North and South Korea in rare talks

Talks to focus on joint industrial park amid tensions over North's rocket launch.

    Seoul officials are seeking the release of a South Korean worker detained for nearly a month [EPA]

    Rocket tensions

    The meeting comes amid tensions over the North's launch of a rocket earlier this month and its subsequent decision to expel nuclear inspectors and restart its nuclear activities following a rebuke from the UN Security Council.

    Kaesong industrial park


      The park opened in June 2003 located near the North Korean city of Kaesong, about 70km northwest of Seoul, the capital of South Korea

    About 100 South Korean firms have set up factories in the park, mostly to assemble products using cheap North Korean labour

    About 38,000 North Koreans work in the park producing or assembling items such as textiles, watches and cosmetics cases

    Minimum monthly wage of $70 is paid to the North Korean state and not directly to workers

    South Korean firms benefit from cheap North Korean labour and land at Kaesong, while the cash-strapped North receives a steady flow of foreign currency in return.

    But relations between the two countries have soured since Lee Myung-bak became South Korea's president in February 2008.

    In December, Pyongyang restricted border crossings and expelled hundreds of South Korean managers from the industrial park, which was once hailed as a model for economic co-operation between the neighbours.

    This was in response to Seoul's decision to cut aid to the North in an effort to push it towards denuclearisation.

    Officials have released few details about Tuesday's talks, but in a sign of the possible tensions surrounding them, South Korea's unification ministry said the two sides had trouble deciding on a venue or format for the discussions.
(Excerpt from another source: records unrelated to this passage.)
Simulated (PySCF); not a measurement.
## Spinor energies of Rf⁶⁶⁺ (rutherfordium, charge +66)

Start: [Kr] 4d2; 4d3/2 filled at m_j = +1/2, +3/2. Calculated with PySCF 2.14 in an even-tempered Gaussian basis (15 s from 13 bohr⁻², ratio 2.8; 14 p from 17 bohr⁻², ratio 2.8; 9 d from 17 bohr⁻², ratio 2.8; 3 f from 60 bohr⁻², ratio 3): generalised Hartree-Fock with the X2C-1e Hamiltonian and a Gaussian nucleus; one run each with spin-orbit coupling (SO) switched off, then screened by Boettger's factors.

    North Korea launched a rocket on April 5, which critics say was a disguised long-range missile test that violated UN resolutions.

    The UN Security Council condemned Pyongyang for the launch and called for tighter enforcement of existing sanctions.

    In response, Pyongyang said it would boycott six-nation nuclear disarmament talks, restart its nuclear facilities and threatened war with the South if it joined a US-backed initiative to halt the proliferation of illicit weapons.